- Mark as New
- Bookmark
- Subscribe
- Mute
- Subscribe to RSS Feed
- Permalink
- Report Inappropriate Content
Hello everyone, I have a subroutine that serves as the force calculation in an n-body simulation shown below. There a couple of arrays that I will describe which will hopefully make the subroutine a little more clear.

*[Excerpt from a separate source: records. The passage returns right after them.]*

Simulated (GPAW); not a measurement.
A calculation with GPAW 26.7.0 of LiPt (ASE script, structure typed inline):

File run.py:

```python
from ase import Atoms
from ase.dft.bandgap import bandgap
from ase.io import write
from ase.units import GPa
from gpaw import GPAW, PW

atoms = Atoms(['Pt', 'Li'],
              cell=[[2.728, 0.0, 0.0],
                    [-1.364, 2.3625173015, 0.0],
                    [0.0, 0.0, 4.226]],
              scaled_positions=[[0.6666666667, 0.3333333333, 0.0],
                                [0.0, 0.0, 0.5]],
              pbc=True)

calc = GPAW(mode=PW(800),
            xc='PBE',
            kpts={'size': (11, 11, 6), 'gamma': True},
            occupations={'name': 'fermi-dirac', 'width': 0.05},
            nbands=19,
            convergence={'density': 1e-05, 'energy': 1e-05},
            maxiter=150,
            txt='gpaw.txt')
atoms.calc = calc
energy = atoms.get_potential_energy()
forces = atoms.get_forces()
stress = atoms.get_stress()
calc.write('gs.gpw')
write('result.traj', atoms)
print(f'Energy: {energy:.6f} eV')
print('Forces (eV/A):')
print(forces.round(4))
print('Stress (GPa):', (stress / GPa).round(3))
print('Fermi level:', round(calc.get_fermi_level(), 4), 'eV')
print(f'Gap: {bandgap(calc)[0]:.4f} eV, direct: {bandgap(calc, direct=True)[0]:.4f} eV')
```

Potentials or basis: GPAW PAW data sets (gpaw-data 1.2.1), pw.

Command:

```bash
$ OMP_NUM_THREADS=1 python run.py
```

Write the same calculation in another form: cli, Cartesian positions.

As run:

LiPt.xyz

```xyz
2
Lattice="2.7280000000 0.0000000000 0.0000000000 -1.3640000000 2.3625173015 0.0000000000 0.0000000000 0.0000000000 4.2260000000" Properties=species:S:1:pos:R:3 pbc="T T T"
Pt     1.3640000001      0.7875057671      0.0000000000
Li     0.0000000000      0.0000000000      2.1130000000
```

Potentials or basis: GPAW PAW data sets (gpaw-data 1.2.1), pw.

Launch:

1. array position. it contains positions of particles and atom types. it is of length number of particles np
type aos
real*4 :: x,y,z
integer :: type
end type aos
type(aos) :: position(np)
2. array neigh. it contains a list of pointers to particles that are within a certain distance of a given particle. it is of type integer.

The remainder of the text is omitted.